On 12/31/2014 12:49 AM, li...@rhsoft.net wrote:
> 
> Am 31.12.2014 um 05:58 schrieb Thom Miller:
>> On 12/30/2014 09:35 PM, Jonathan Hermann wrote:
>>> Ok, then it's by design. So spamassassin/amavis will have to do.
> 
> don't get me wrong but re-consider setup a complex, public reachable
> mailserver without have *basic* understanding how email works at all
> 
> otherwise you would not wonder that gmail, hotmail and all the others
> don't need the auth credentials of each and every user to send him his
> mails from their users
> 
>>> Am 28.12.2014 um 21:50 schrieb Wietse Venema:
>>>> Jonathan Hermann:
>>>>> I can send mail from an external source (e.g. mail client on my
>>>>> notebook) to a local user (local on my mailserver) without
>>>>> authentication. I'm not sure, is this by design?

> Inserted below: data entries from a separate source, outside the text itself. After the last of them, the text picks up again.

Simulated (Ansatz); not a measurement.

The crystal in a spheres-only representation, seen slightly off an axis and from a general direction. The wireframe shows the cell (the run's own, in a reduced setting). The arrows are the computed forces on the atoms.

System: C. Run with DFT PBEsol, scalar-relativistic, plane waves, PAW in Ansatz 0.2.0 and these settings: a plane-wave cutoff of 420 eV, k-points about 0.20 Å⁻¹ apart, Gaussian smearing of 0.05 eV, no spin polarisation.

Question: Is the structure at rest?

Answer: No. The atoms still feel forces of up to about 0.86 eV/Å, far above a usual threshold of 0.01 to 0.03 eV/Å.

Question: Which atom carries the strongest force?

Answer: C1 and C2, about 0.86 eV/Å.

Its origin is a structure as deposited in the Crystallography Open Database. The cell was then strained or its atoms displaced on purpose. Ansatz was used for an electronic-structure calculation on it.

>>>> By default, *any* system can send mail to a local address. Postfix
>>>> normally requires client authentication only when a client wants
>>>> to send mail to a remote address.
>>>>
>> If you don't want to receive any mail from other mail servers to your
>> postfix, you could blacklist all ips with postscreen
>> http://www.postfix.org/postscreen.8.html and make your authenticated
>> connections to port 587 with Thunderbird or whatever clients you choose.
>>
>> Not certain if that's what you're looking for but I get the impression
>> you do not expect incoming mail to Postfix
> 
> uhm if you don't want to receive from outside then just don't open port
> 25 in the firewall or even remove the smtp line from master.cf so that
> postfix even don't listen on port 25 - but for no vali dreason start to
> configure postscreen
> 
> or just require auth in main.cf globally
> 
> smtpd_recipient_restrictions = permit_mynetworks
>  reject_non_fqdn_recipient
>  reject_non_fqdn_sender
>  reject_unlisted_sender
>  reject_authenticated_sender_login_mismatch
>  permit_sasl_authenticated
>  reject
> 

I think your solution is much easier, but since he's using Fetchmail
which I believe uses SMTP to talk to his mail server, he'll need to
leave the smtp line in master.cf. Blocking 25 at the firewall is fine.
Requiring auth on 25 would require Fetchmail to be configured to
authenticate to forward what it brings in, which I'm sure it can do.

Postscreen only came to mind as a first thought because I was actively
making changes to it right before I read the message. Blocking at the
firewall is probably the best choice.